Fuses are an overly abundant electrical component, and they come in all sorts of shapes and sizes. This would make picking out a replacement easy, except there are so many types of fuses out there that the likelihood of two aesthetically identical fuses having the same operating specs is pretty low. This identity crisis can lead to mistakes in selecting a new or replacement fuse, which puts workers and equipment at risk.
For example, control circuit fuses have a variety of different voltage ratings, ranging from 32 V to 600 V and interrupting ratings of up to 100 kA. As the physical size of these fuses does not vary with voltage or interrupting rating, the most common cause of misapplication is due to improper voltage or interrupting rating selection. When a system fault occurs and an improperly sized fuse tries to interrupt an overcurrent event, there can be adverse consequences. If the fuse is too small in rating, it will trip too easily, leaving you with unexpected down time. However, if the fuse is too large, it won’t trip in time which can cause heat spikes and fires as the circuit is stuffed with more current than it can handle.
Although it is evident your control circuits and employees' safety are a priority, you cannot intentionally pick low-rating fuses hoping to skip a fiery ordeal—this would only result in breaking fuses left and right.
Making the Right Choice
When choosing your fuse(s), there are three main things you need to look at: fuse type, voltage rating, and interrupting rating. Finding the right control circuit or supplemental fuse is easy when you take each of these into consideration.
There are all kinds of fuse types from time-delays for inductive loads to fast-acting fuses for resistive loads. Making sure you are providing the right style of protection is a matter of first determining what your control circuit requires and then picking the type of fuse that suits that need.
The voltage rating must be equal to or greater than the circuit voltage for the proper application of an overcurrent protective device. If such a device is applied beyond its rating, there may be potential for fire and arcing energy, posing a severe fire risk to other components in the panel and to workers on the outside. It is important to make sure you know the voltages that will be across your fuses so you can buy a properly rated fuse.

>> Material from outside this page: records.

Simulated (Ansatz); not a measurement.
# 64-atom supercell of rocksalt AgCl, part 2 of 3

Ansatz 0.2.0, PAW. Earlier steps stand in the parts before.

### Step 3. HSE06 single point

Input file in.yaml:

Interrupting RatingThe interrupting rating must be equal to or greater than the available short-circuit current. An overcurrent protective device must be able to safely interrupt short-circuit currents to which the equipment can be subjected. If the fault current exceeds a level beyond the capacity of the protective device, the device may rupture, causing additional damage. Therefore, it is important to use a fuse that can sustain the largest potential short-circuit currents. Failure to apply fuses with the appropriate interrupting rating can be a serious safety hazard.